Digital security act: Special cell’s nod must for filing case
No case can be filed under the Digital Security Act without the express approval of a special cell headed by the divisional commissioner, the ICT ministry proposed yesterday.
The proposal was sent to the law ministry for vetting, said sources at the ICT division.
According to it, this three-member cell will be set up in every division.
While the divisional commissioner will head the cell, the other two members will be the divisional cyber tribunal's judge and an additional district magistrate.
Prior to filing or accepting any case under the DSA, the details must be presented to this cell and a minimum of two members must provide consensus, said the sources.
The cell does not need to meet physically and can convene virtually to provide a decision.
These steps are to be followed when deciding to prosecute someone for the publication of false, offensive or defamatory information, instances of cyber-terrorism, breach of government secrecy and illegal transfers of data.
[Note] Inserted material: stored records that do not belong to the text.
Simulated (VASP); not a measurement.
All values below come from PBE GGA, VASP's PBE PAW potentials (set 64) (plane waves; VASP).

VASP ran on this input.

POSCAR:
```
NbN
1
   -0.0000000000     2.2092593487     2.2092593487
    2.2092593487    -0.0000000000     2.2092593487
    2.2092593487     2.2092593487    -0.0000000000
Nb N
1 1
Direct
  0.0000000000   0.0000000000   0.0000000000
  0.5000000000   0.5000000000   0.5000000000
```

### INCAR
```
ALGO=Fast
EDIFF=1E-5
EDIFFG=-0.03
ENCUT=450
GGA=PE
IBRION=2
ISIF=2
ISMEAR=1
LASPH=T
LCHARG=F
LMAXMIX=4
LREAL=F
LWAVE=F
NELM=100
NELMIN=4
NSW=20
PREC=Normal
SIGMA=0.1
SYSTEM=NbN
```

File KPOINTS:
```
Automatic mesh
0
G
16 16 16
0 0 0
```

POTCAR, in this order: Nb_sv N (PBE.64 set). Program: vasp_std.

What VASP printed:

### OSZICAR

Law enforcers must notify the cell and seek its approval in cases of arrests without warrants.
The proposal came at a time when UN high commissioner for Human Rights Michelle Bachelet said they were engaging with the government on the review of the act.
Speaking at a press conference at the Intercontinental Hotel yesterday, Bachelet said, "We have submitted our recommendations for the repeal and revision of certain provisions of the act, with a view to ensuring their compliance with international human rights laws and standards, and preventing arbitrary application or misuse."
The law allows the government to make rules for carrying out the purposes of this act. It states, "If any difficulty arises in implementation of the provisions of this act, the government may, by notification in the official gazette, take any necessary action in this regard to remove such difficulty."
If the law ministry approves the proposal, it will be published as an official gazette under the orders of the president.
If a gazette is published in this regard, this will be the first instance of a rule being passed to aid the implementation of the DSA.
The act has been consistently criticised for being unfairly used to silence journalists and proponents of freedom of expression, to target political opponents and to victimise minority communities.
Data from the Centre for Governance Studies and independent sources show that between 2019 and February 2022, at least 224 journalists were prosecuted and at least 70 arrested.
At the moment, 14 of the law's 20 offence-related sections are non-bailable, while it allows for arrest without warrant. A warrant is not needed even in instances where an offence is yet to be committed but officers "suspect it will be so".
Since the beginning of this year, Law Minister Anisul Huq had been making comments about taking steps to address the problematic implementation of the law. In January, he said the law can be amended if necessary.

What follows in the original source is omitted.